Plato might argue that the contradictions within the sections are not true oppositions, but merely competing thoughts. When a thirsty person decides not to go to the store for a drink in the middle of a blizzard, their rationality is overruling their desire. When they choose to get a drink and miss the play, they are simply deciding that the drink is more desirable at that particular moment, and no contradiction or overruling within the soul becomes apparent. In this way, Plato can defend his division of the soul and move on to finish his allegory to the city.
With the divisions of a tripartite soul securely established, Plato applies the ideals derived from the discussion of the city to his view of the soul. He first addresses the rational part of the soul. Its ability to control the other parts makes it a natural candidate for the position of the rulers and the virtue of wisdom. Plato asks "Isn't it appropriate for the rational part to rule, since it is really wise and exercises foresight on behalf of the whole soul, and for the spirited part to obey and be its ally?" (441e). Next, Plato looks at the spirited part of the soul, which he associates with the soldiers and notes that "it is because of the spirited part2E.. that we call a single individual courageous" (442b). Finally, he examines the appetitive part of the soul, relating it to the general population of the city (442c). Plato again argues that a person is moderate in as much as all three parts of the soul realize their proper places, placing the greatest burden on the larger appetitive soul (442c). Finally, when the rational, spirited, and appetitive souls are in harmony and do not interfere with one another, the soul embodies justice.
Plato's derives his tripartite theory of the soul in Republic through a search for the ideal of justice. Moving from justice in the city to justice in the individual, Plato provides a convincing argument for his theories. In Phaedo, Plato also examines the nature of the soul, but he does so without a specific goal in mind. As a result, his findings in Phaedo show a simpler, more universal nature of the soul. The contrast between the two is most clearly evident in Plato's application in Phaedo of the same idea of restraint from desires as he used in Republic.
Plato uses the example of a thirsty individual restraining himself from drinking in Phaedo and in Republic (Republic 439c, Phaedo 94b-c). In Phaedo, he introduces the argument in support of his ideas on the immortality of the soul. Plato believes that the immortal soul existed before it had life in the body, and will continue to exist after the body's death. Looking first at the pre-existence of the soul, he introduces the idea of recollection, noting that "we must at some previous time have learned what we now recollect. This is possible only if our soul existed somewhere before it took on this human shape" (73a). This argument calls for the existence of the human soul before it entered the body, but it does not satisfactorily prove the immortality of the soul, nor does it establish that the soul lives on after death.
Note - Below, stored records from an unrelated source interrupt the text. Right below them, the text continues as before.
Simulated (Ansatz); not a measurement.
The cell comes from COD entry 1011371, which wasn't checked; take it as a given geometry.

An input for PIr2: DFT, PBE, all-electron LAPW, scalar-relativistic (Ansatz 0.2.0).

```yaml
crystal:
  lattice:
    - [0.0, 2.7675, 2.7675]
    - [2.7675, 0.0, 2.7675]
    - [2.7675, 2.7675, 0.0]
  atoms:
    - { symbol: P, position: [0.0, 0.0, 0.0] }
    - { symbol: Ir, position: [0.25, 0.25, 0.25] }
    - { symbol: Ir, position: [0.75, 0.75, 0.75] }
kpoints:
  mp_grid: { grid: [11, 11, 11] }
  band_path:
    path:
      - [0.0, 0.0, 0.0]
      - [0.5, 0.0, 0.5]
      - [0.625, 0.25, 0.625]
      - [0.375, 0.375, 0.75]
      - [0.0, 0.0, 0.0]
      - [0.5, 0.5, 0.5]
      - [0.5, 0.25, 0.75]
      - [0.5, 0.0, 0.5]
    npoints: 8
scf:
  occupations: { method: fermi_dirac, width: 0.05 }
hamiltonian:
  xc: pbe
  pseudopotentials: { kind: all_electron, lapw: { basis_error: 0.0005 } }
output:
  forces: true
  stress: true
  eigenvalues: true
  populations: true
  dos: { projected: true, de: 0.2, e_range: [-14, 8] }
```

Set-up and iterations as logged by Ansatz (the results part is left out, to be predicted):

To address these concerns, Plato turns to the somewhat unconvincing idea that the soul is a Form. Here he argues that the soul "is most like the divine, deathless, intelligible, uniform, indissoluble, always the same as itself;" in essence, that it is most like a Form (80b). This somewhat unconvincing argument is exploited by the antagonists in the dialogue who point out that a soul in this sense would be independent of the body, but the soul seems to act more in harmony with the body, overseeing it and looking after its health (86b). Here we have the introduction of Plato's idea of the thirsty soul restraining itself from drink once again. Plato notes that "if the soul were a harmony, it would never be out of tune with the stress and relaxation of the elements... it would follow and never direct them" (94c). The idea that when a body is thirsty it can be restrained by the soul contradicts this idea of harmony. The soul is not "following" the body, but rather it "appear[s] to do quite the opposite, ruling over all the elements of which one says it is composed" (94d). This observation adequately defends Plato's position in the Phaedo, but it raises some questions about Plato's true beliefs on the matter.
When compared directly with the passage in Republic, Plato's words are clearly contradictory. In Republic, he used the idea of restraint to show a conflicted, divided soul. In Phaedo, however, he uses it to show a strong, resolute, and most importantly unified soul. While the Republic suggests that the appetitive desires are contained within the soul itself, Phaedo seems to suggest that the desires are separate from and controlled by the soul. There is no rational soul overruling the appetitive soul in Phaedo, it is simply the soul overruling the body. In this way, the appetitive and spirited sections of the soul are moved into the body in Phaedo, yet they are incorporated into the soul in Republic.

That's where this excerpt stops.